Israel needs to reform its judiciary

Why can’t Israelis have a say in who gets appointed to the court?

PEOPLE ATTEND a campaign event for Senator David Perdue (R-GA) and Senator Kelly Loeffler (R-GA), in Milton, Georgia, last week.  (photo credit: AL DRAGO/REUTERS)
PEOPLE ATTEND a campaign event for Senator David Perdue (R-GA) and Senator Kelly Loeffler (R-GA), in Milton, Georgia, last week.
(photo credit: AL DRAGO/REUTERS)
Next week, voters in Georgia’s runoff election will be deciding who controls the US Supreme Court. Conservative voters hope to retain the judicial status quo via Republican candidates while liberal voters are marshaling to possibly pack the courts or at least push it toward a more liberal philosophy.
Israelis, on the other hand, will not have that opportunity when they vote yet again in March. Since the founding of the state, the court has been tilted in one direction, to the Left. It’s been that way since Israel’s first justice minister, Pinchas Rosen, picked fellow Mapai buddies as judges, making his law partner, Moshe Smoira, a fellow German Jew, the court’s first president.
The only Jew on the British Mandate Supreme Court, Gad Frumkin, was denied an appointment by Rosen because he didn’t fit his ideological mold. Since then, one friend has brought another, and the Supreme Court has remained a bastion of that same clique and their ideological successors. Yes, occasionally a religious or right-wing judge gets nominated, but they are always kept in the minority as not to endanger the hegemony of the ideological Left.

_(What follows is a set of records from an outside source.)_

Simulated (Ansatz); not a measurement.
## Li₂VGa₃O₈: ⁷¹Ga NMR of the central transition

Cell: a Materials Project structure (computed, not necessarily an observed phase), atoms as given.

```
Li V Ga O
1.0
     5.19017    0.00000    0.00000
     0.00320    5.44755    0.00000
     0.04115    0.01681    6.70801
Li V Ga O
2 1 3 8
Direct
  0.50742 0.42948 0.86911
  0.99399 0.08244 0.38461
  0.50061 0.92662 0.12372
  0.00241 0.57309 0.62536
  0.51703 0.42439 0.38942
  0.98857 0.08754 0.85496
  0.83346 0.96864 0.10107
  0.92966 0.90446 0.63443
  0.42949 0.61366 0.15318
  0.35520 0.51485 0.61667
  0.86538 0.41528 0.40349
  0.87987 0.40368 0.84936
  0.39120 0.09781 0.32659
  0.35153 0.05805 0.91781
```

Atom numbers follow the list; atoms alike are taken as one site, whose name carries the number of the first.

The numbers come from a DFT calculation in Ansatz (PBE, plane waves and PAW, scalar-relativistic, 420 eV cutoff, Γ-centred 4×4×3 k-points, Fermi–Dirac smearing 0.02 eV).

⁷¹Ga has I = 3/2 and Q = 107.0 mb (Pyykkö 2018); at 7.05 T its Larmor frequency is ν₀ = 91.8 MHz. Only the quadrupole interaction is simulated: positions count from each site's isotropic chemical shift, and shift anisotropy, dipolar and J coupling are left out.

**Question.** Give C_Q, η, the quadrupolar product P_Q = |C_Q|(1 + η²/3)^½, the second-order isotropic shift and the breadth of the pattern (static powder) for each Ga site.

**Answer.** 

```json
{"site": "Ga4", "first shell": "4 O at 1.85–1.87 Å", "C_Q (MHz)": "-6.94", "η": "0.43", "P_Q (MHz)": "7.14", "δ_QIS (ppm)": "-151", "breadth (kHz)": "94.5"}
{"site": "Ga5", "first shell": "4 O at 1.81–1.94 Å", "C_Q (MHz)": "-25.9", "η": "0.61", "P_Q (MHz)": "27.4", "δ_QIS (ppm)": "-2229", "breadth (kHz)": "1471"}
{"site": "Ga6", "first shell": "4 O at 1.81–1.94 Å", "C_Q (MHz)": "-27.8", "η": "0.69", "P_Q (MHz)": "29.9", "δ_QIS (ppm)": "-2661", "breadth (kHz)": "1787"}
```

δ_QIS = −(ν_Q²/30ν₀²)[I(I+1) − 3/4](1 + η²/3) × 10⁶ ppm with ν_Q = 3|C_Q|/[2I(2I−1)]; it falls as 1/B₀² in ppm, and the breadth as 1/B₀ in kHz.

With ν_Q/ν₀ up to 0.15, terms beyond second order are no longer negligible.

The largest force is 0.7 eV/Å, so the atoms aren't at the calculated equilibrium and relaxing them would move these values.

Breaking this monopoly is tough. Unlike in the US where there is vigorous public debate and elections can decide the president who nominates and the senators who must consent to the appointment of judges, Israeli citizens have no voice in judicial appointments. Justices are selected by a committee made up of present Supreme Court justices, Israeli Bar and Justice Ministry representatives. It’s backroom politics.
Because a super-majority is needed, friends of friends, all the way back to Rosen’s time, will block anyone who does not care to be an old-time Mapainik. During Ayelet Shaked’s tenure as justice minister, she shook things up about a bit. Between cajoling and threatening judicial reform, some judges who were not Rosen clones did get appointed. Still, the vast majority of justices on the Supreme Court retain a Mapai-like judicial philosophy.
The swinging pendulum of the US Supreme Court creates an environment of debate between varied viewpoints. Justices Ruth Bader Ginsburg and Antonin Scalia would double-date and attend the opera. That friendship must have included vigorous legal debates between these two notable justices whose viewpoints were so different. Perhaps those conversations brought about compromise. With the Israeli court dominated by one ideology, the chances of jurists hearing diverse points of view and seeking compromise for the good of society are slim. The friends who have nominated friends are undoubtedly in an echo chamber of their own creation.
THIS BECAME clear to me when former Supreme Court president Dorit Beinisch visited California a few months after she finished her tenure. She attended a small meeting with some local rabbis at the local Israeli consulate. There were just a few of us, and as the meeting wore down, I began to schmooze with Justice Beinisch.
Finally, I asked her about her ruling invalidating the Tal Law – crafted by former Supreme Court justice Zvi Tal, one of the rare religious jurists – as a legal compromise on the drafting of yeshiva students. Beinisch’s ruling invalidating the Tal Law had put the Israeli political system into chaos, creating political tensions that continue to this day. I expected her to defend it with a legal explanation citing certain precedents. But instead, she simply said, “It wasn’t working. We needed to change it.”
At that point I decided not to push the matter, but I was flabbergasted. Whatever side of the issue you are on, “It isn’t working” is not a legal argument. My first thought was, “Who made you the Queen of Israel? And if you really feel that way, why not resign your position as president of the court, cross the street to the Knesset, and run for office?” Politicians propose bills to fix what “isn’t working.” Judges, on the other hand, define law. Clearly, Beinisch crossed the limits of her role.
When anyone criticizes the court for its lack of judicial restraint, the first reaction is, “You are putting democracy in danger.” Almost always, these voices come from the political Left, because it comes down to one simple fact: They can’t win at the ballot box, so they vilify anyone who challenges their judicial hegemony.
As long as the last remnants of Israel’s old Mapai Party have a super-majority, the court will remain unbalanced, and the relevance and respect for the court will only continue to deteriorate. Compromise and consensus are key, and finding middle ground is the glue that holds a diverse society together. As long as the court acts with judicial elitism, turning out rulings that shake society because they feel “it’s not working” instead of by judicial principle and compromise, Israeli democracy will remain at risk.